How Easy is It to Steal From Billionaires
Billionaires Don't Make Their Billions — They Steal Them From the Poor
Here's what you can actually learn from Bill Gates & Co.
The only thing better than controlling money and power is to control the efforts to question the distribution of money and power. The only thing better than being a fox is being a fox asked to watch over hens.— Anand Giridharadas
Writing about business moguls sells like hotcakes. If you type any famous billionaire into the search bar, you see articles hundreds of thousands of people read.
You can read about Bill Gates's Favorite Books, Jeff Bezos's Lazy Saturday Morning Routine, and What Separates Dreamers from Doers According to Steve Jobs.
Most entrepreneurs see billionaires as role models. Those who make so much money must do something right and have important lessons to teach.
With this article, I want to leverage this energy and show you the eye-opening lessons I learned from billionaires like Bill Gates, Jeff Bezos, and co. They had a remarkable impact on how I think about money and wealth.
Billionaires Own an Inconceivable Amount of Money
First of all, we need to wrap our heads around how much money a billionaire owns. To become a billionaire you need to know what a billion is.
Here are two brain teasers:
1. If one dollar equals one second, how long do you have to count to get to a million?
10 hours? 24 hours?
Wrong.
The answer is 11.5 days.
Bill Gates isn't a pip-squeak millionaire, though. He owns billions.
Here's the next arithmetic problem:
2. If one dollar equals one second, how long do you have to count to get to a billion?
Most people I ask say a month or a year once they know the answer to the first question.
Wrong again.
The answer is 32 years.
It gets better. Bill Gates owns 130 billion dollars while Jeff Bezos has 212 billion. You have to count their dollars for 128 years and 211 years, respectively.
Check out Wealth, Shown to Scale if you find the answers hard to believe. It visualizes the wealth of the world's richest people. Prepare for a lot of scrolling.
Our brains aren't evolved to understand large numbers. This plays into the hands of Jeff Bezos, Bill Gates, and co. We think they're rich and, therefore, must do something right, like read killer books or ace their morning routine.
We don't understand how rich they are. You can be insanely disciplined, well-read, and determined. Still, you won't make a billion dollars, because…
Billionaires Didn't Earn Their Wealth
You can't make a billion dollars through hard work and discipline.
As Alexandria Ocasio-Cortez put it,
No one ever makes a billion dollars. You take a billion dollars.
There are two ways to become a billionaire:
- Inherit it;
- Inhuman, relentless exploitation of the poor and the working class.
If you make $250,000/year (more than triple the US median family income of 2020) it'd take you 4,000 years to make a billion.
If you make $15,000 (the US minimum wage) It'd take you 66,000 years.

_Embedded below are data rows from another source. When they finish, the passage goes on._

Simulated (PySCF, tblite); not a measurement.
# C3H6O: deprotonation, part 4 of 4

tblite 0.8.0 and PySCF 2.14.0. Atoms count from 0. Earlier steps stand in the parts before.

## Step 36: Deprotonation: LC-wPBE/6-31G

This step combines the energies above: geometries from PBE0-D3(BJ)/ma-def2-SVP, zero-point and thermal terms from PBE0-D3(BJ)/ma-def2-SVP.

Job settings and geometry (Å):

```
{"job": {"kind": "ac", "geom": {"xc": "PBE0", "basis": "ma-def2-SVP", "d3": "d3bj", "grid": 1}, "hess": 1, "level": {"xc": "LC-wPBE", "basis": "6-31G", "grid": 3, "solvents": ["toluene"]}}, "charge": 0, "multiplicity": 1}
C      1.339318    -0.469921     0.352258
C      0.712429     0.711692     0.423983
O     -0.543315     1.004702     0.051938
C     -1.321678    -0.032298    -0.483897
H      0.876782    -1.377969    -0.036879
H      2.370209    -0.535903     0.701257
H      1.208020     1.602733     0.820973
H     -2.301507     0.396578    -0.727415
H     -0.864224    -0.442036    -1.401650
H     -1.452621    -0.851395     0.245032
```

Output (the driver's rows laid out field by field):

A billionaire doesn't work 66,000 times harder than a housekeeper.
Therefore, there's no such thing as a self-made billionaire. Show me a billionaire and I'll show you a system they exploited and/or a vast inheritance.
Bill Gates became wealthy through other people's labor. He built Microsoft through relentless resource extraction. The plastic, rare metals, and energy to build and power the computers and manufacturing plants are results of slavery, oil drilling, and child labor.
This exploitative process happens everywhere you look:
Jeff Bezos is the world's richest man. His Amazon employees qualify for food stamps and can be fired for taking bathroom breaks.
Mark Zuckerberg became a billionaire by exploiting our privacy and psychology.
Billionaires Hoard Wealth
If you earned $10 million in your lifetime you'd consider yourself rich. However, you'd still be $990 million away from being a billionaire.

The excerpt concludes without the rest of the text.